Blog #14: WS5.1, #2

2. a) Suppose you are observing two stars, Star A and Star B. Star A is 3 magnitudes fainter than Star B. How much longer do you need to observe Star A to collect the same amount of energy in your detector as you do for Star B? 

If the fluxes of Star A and Star B are \(F_A\) and \(F_B\), their magnitudes (\(m_A\) and (\m_B\)) should obey the relationship \(\frac{F_A}{F_B} = 2.5^{m_B-m_A}\). Since Star B is 3 magnitudes brighter, \(\frac{F_A}{F_B} = 2.5^3 = 15.6\). We'd need to observe Star A for about 16 times longer to get the same amount of energy.

b) Stars have both an apparent magnitude, m, which is how bright they appear from the Earth. They also have an absolute magnitude, M, which is the apparent magnitude a star would have at D = 10pc. How does the apparent magnitude, m, of a star with absolute magnitude M, depend on its distance, d, from you? 

The flux of the star at distance d would be \(F_d = \frac{L}{4\pi d^2}\), so the flux at the standard distance of 10 pc would be \(F_D = \frac{L}{4\pi (10pc)^2}\). We can then take the ratio of the two and use that to solve for m.
\(10^{0.4(m-M)} = \frac{F_D}{F_d}\) which simplifies to \(\frac{d^2}{D^2}\)
\(0.4(m-M) = log(\frac{d^2}{D^2})\)
\(m-M = 2.5log(\frac{d^2}{D^2})\)
\(m = M+5log(\frac{d}{D})\) where D = 10pc.
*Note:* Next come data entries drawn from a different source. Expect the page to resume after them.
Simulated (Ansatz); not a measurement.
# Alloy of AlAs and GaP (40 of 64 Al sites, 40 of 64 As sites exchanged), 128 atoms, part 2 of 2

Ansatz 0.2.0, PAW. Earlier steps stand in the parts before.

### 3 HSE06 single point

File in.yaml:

c) What is the star's parallax in terms of its apparent and absolute magnitude? 

We can rewrite the equation above to solve for d instead of m.
\(d = D*10^{0.2(m-M)}\)
We can then plug this into the parallax equation, \(\theta = \frac{1AU}{d}\).
\(\theta = \frac{1AU}{D*10^{0.2(m-M)}}\) where D = 10pc.